A quick run into the store, a child left in a car, and even parents forgetting their child in the car…these are all incidents that have played out in Guam’s hot island heat. And while some go unnoticed, others have garnered the attention of the public.
Intentional or not it happens more often than publicized. Raising the question how has the government responded to incidents of children left in cars alone?
The most recent case involves a 6-month-old baby left in a car in the parking lot of University of Guam last Friday by her mother, Elizabeth Liendhart Taisacan, which she said was unintentional. She spent two days in detention before she was released and has yet to be charged. The government, however, has stated that the case is still active.
In 2017, a South Korean couple, one a lawyer and the other a judge, deliberately left their 6-year-old in a car at the Kmart parking lot while they went shopping, telling police that they were only gone for three minutes. However, court documents state that 45 minutes had passed after the children were found before the couple emerged from the store. The parents pleaded guilty and were let off the hook with paying a fine of $500 each in addition to court fees, closing the case.
While the children in both these case were unharmed, there have been other cases where tragedy befell the child.
In August 2014, 3- month-old Tyler Cruz died after he was forgotten in the family car for two hours. He had suffered burns from the scorching heat and his cause of death was asphyxiation. His parents, Victoria Siatong and Shawn Cruz, took plea deals for child abuse, and completed conditions of a deferred plea for negligent homicide and leaving a child unattended in a mother vehicle. Both did not serve any jail time.
In April 2013, Senior Probation Officer Anthony Morcilla forgot his 2-year-old daughter for seven hours in a hot truck parked at the Judiciary of Guam before he remembered she was there. The child died as a result. A jury of 12 found him not guilty of negligent homicide, leaving a child unattended in a motor vehicle and child abuse.
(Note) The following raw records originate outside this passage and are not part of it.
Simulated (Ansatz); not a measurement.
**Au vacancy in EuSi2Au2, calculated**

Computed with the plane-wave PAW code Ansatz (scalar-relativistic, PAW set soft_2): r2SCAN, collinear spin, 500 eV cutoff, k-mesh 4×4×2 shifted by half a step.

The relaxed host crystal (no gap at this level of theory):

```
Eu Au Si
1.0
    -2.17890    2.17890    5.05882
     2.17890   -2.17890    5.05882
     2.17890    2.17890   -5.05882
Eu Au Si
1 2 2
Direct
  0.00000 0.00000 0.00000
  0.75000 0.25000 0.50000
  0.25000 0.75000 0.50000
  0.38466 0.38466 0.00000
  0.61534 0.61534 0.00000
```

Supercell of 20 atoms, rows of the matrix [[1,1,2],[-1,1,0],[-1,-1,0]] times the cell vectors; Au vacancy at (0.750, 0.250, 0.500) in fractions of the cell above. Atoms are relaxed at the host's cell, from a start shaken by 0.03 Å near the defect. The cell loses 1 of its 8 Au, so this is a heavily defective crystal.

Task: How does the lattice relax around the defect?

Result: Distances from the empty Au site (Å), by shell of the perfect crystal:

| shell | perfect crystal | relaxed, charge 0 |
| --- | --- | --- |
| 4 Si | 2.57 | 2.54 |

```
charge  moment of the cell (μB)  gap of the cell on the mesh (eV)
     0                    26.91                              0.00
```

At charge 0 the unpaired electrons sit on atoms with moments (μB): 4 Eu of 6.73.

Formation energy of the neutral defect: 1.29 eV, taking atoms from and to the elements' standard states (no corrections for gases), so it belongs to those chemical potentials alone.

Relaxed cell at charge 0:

In response to this incident, the Office of the Attorney General responded that “justice did not fall on deaf ears.” Former AG Lenny Rapadas continued on to say, “the law applies to good people as well as the bad. Justice sometimes means doing what is right and not what is popular.”
While each case resulted in no jail time, judgment comes in different forms. This raises the question is it possible to forget your child?